By Mohamed Jameel Al Ramahi
How a smart battery system in Scotland could advance renewable energy-powered electricity grids in the UAE, writes Mohamed Jameel Al Ramahi, CEO of Masdar
Bobbing in the water 25km off the coast of northeast Scotland are the five colossal wind turbines of the world’s first commercial-scale floating wind farm.
Jointly developed by Equinor of Norway and Masdar of Abu Dhabi, Hywind Scotland may only be relatively small in scale at 30 megawatts (enough capacity to power roughly 6,000 homes), but it is at the forefront of the technological drive to unlock the immense power of the elements to produce electricity sustainably.

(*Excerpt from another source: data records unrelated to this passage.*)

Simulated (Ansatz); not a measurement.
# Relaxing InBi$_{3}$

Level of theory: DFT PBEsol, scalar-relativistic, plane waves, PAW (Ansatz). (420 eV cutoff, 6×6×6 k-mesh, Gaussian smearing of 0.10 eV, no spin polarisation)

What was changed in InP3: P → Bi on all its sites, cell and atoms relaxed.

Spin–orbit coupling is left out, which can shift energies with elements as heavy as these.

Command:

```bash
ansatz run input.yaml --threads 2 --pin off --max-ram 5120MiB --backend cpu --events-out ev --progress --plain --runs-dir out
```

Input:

Following the project’s unveiling last October, Masdar and Equinor are now working together to maximise the full commercial potential of Hywind Scotland’s electricity output with the help of an intelligent battery system.
“Batwind”, officially launched on June 27, is the world’s first battery storage solution connected to an offshore wind farm. It aims to make wind power a more reliable electricity source, capable of feeding the electricity grid even when the wind isn’t blowing.
Installed at the onshore substation connecting Hywind Scotland, Batwind has a storage capacity of 1.2 megawatt-hours, equivalent to 1.3 million iPhones.
Using sophisticated data-analysis algorithms, it determines when to store and then release electricity when it is most needed, and for the best market price.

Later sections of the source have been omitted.